My nose is stuffed up, my eyes are watering continuously. I feel like I'm in a sort of half-reality fog. The kind of half-reality where I can talk myself into or justify eating almost anything. I'm not myself and I know it. For a long time, I thought this was myself, but now I know better. Yes friends, after over 120 days of being solid, I ate items containing sugar, flour, and items that possibly contained ingredients I cannot pronounce. I drank a ridiculous amount of alcohol. I am hanging onto a familiar ledge. See, once I allow that stuff into my body, something in me changes. Sugar is poison and it changes the way my body works and the way my brain thinks. It fools me into thinking I can handle it, and that I have everything under control, yet forces me to continue feeding sugar inside me. If I'm not careful and catch it quick, soon I'll be eating anything and everything and gain 6-10 pounds.
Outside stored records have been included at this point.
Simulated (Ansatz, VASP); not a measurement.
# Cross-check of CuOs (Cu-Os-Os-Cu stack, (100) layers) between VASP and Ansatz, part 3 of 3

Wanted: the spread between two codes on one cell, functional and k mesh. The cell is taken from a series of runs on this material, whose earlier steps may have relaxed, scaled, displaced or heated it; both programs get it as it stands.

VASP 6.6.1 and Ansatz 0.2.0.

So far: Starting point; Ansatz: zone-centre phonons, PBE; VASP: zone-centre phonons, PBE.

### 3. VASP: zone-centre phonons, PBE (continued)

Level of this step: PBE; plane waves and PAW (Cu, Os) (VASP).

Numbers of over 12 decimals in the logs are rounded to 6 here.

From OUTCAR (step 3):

I don't know that I can point to a single event that forced me to put the brakes on and come here to let you all know that I need to start over. Last week, I remember a homemade cookie tray in our break room that I stole a few tastes of, candies (dark chocolate), alcohol (too much!), a tiny (less then 1") slice of cake eaten while intoxicated. Each of these events on their own could have been forgiven, but strung together in successive days? No way. For once, this re-set is not about the AMOUNT of the offending items consumed, but the WAY in which they were consumed. The feverish got-to-have-it-now-can't-resist feeling, making sure no one saw, the guilt, and the subsequent fantasies/cravings about what to eat next "since I'd already blown it"- these are not healthy ways to go about eating anything. I KNOW THIS.
The return of my allergies and feeling 'not like myself' are excellent motivators to hang on, practice what I know, and pull myself up over that ledge. I have the strength, I have the ability, and now I'm doing it. Besides, I know what happens if I let go now- I've done that plenty of times. I don't know what happens if I pull myself up, and that is what I really want to find out. I know I said that if I ingested grains/sugar/whatever that my year would start over. After making it 120+ days, I'm revisiting that. I thought about it long and hard, and decided to kick myself back to day 100. I'm essentially taking a Mulligan on the month of December. Before the cocktail party, before Vegas, before Christmas. I think this is absolutely fair, I EARNED those first 100 days. For the ultimate reality check, I stepped on the scale to see what my effect my "bender" had. According to the scale? Absolutely none. But I know better- I know that trick and I'm not falling for it.
I so desperately wanted to make it through a December where I abstained from cookies/desserts/candies and the like. I just wanted to see if I could do it. I'm not going to sit here and make myself crazy trying to pinpoint events that could have contributed to this deviant behavior, rather I'm just going to take my penalty and move on with even more conviction then before. Let's just chalk it up to the Holidays being a tough time. Even if I think I'm immune to the crazy and the emotions, apparently, I'm not. I'm human. And really, when I think about it? 120 days is a DAMN good stretch, um 1/3 of one year! I will be over the moon excited if I can make it another 120 days, but if I don't, you'll be the first to hear about it.
I've got a challenge buddy lined up for January (Tammy? You still in?) and I'm taking these next few days before we begin to really jumpstart my feeling good. Yesterday I ate no offending items. Today is much of the same with some gym sprinkled in. I imagine I will start to feel better later today and definitely by tomorrow. I made my breakfast for the rest of the week with the tasty Omega-3 rich eggs from the ladies out back, I'll be lifting some heavy things at lunch time, and I will be staying far, far away from sugar and crap that makes me feel like ick.